China’s New Scrap Import Rules and Export Tax Rebate Changes Shake Nonferrous Metals Market

China’s Nonferrous Metals Scrap

China Eases Scrap Import Rules
In a significant move to boost its recycled metals industry, China recently announced new import regulations for nonferrous scrap metals. Effective from November 15, the rules, co-signed by six government agencies, simplify the inspection process for aluminum and copper scrap entering the country. Under the new guidelines, these materials will undergo visual inspections rather than more stringent testing, including radioactive contamination checks. This shift opens the door for a wider range of scrap types to enter the market, potentially including brass scrap and other copper alloys. These changes reflect China’s intent to better integrate nonferrous scrap into its economy and promote “high-quality development” of the recycled metals sector.

Previously, China’s inspection protocols for scrap metal were seen as unpredictable and complex, deterring international traders. However, the new rules signal a more welcoming stance towards nonferrous scrap, a move that is expected to drive increased imports of recycled metals, such as No. 2 copper, into China. The government has also stated that recyclable copper, aluminum, and alloys that meet the specified quality standards will no longer be considered “solid waste,” allowing these materials to be imported freely.

Tax Rebate Removal Puts Pressure on Aluminum and Copper Producers
In a related but separate policy development, China’s Ministry of Finance has announced the cancellation of export tax rebates for finished and semifinished aluminum products, as well as copper. This rebate had been a key financial incentive for aluminum producers, with some receiving up to 13% of the value of their exports. The tax rebate had been criticized for contributing to overcapacity in the aluminum sector, and its removal is seen as an effort to curb excessive production and reduce global market imbalances.

The immediate impact of this decision has been a rise in aluminum prices on the London Metal Exchange (LME), as traders anticipate a tightening of supply in China’s aluminum market. As China exported 5.2 million metric tons of semifinished aluminum in 2023—around 7% of global aluminum trade—the withdrawal of this rebate could lead to a shift in global trade dynamics. Industry analysts are speculating that the move may help level the playing field for non-Chinese aluminum producers, potentially leading to a more favorable market environment for them.
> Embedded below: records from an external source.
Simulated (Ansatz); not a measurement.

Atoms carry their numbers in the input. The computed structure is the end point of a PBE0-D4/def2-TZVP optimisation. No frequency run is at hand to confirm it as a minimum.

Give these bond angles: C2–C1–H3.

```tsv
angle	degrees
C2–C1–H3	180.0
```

Broader Market Implications
These simultaneous policy changes could reshape the landscape of global nonferrous metal trade. While the easing of scrap import restrictions is expected to support China’s recycling sector, the removal of export rebates for aluminum and copper may reduce China’s influence over the global supply chain. The ripple effects of these decisions will be felt across markets, particularly in countries that depend on Chinese imports of semifinished aluminum and other nonferrous metals.